Stress has a similar effect. Under pressure, attention narrows. What once appeared complex is reduced to what is immediately manageable. In ethics, this can mean harsher decisions. In aesthetics, a loss of sensitivity. In questions of meaning, a narrowing to what is urgent.

Social settings shift conviction in another way. Surrounded by others, responses align. What becomes visible, what carries force, and what is expressed can move with the group. A hesitation may disappear when others respond with certainty. Doubt may not be expressed, or not even felt in the same way.

A reaction that would not arise alone becomes possible together.

Repeated exposure changes what stands out and how strongly it convinces. What once drew attention may no longer do so. Images that once disturbed become familiar. Situations that once called for response pass without notice. What convinced before may lose its force because it no longer becomes salient in the same way.

Conversely, attention can be directed and intensified. A situation is framed so that certain aspects stand out more strongly. What might otherwise pass becomes central. Conviction can build quickly when attention, affect, and shared response align.
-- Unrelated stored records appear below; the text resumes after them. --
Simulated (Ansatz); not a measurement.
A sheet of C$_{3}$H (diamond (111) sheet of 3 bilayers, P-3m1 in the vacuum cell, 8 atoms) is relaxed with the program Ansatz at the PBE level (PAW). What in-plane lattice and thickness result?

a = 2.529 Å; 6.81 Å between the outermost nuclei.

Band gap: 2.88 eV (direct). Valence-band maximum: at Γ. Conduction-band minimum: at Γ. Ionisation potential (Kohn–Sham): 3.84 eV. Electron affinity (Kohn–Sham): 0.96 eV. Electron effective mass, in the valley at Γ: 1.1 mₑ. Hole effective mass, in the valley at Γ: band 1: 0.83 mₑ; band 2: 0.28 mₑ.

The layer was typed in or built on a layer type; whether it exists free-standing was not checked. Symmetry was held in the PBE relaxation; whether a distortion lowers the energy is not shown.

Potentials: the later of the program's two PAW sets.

Over longer periods, conviction can drift as what is repeatedly encountered, reinforced, and made intelligible changes. What once felt natural may no longer do so. Standards shift. What was taken seriously may lose importance, and what was once peripheral may come to the center.

Such changes often do not occur through argument alone. They arise as what becomes visible, what is reinforced, and how situations are interpreted shift over time.

Memory plays a central role in what remains convincing.

Most convictions do not last. A reaction arises and fades. What seemed important in one moment is no longer present in the next.

What remains depends on what is remembered, and how it is remembered. Memory does not simply preserve what was strongest or most justified. It depends on attention, repetition, emotional force, and the context in which recall occurs.

Stories give memory structure and shape what is retained. What remains convincing over time depends on which moments are recalled, how they are connected, and how they are retold.

Memory does not preserve conviction unchanged. What is recalled can shift. Details are lost, emphasis changes, connections are added or removed. What once convinced may appear differently when remembered, or may no longer convince in the same way.

Convictions that have taken hold across many of these mechanisms can remain remarkably stable over long periods. What took hold early, was reinforced repeatedly, and became part of how one understands oneself can continue to shape what convinces much later.

This stability is not equally visible in all persons or at all times. Some lives show a striking continuity of conviction, especially where conditions remain stable. Where they do not, conviction changes more readily.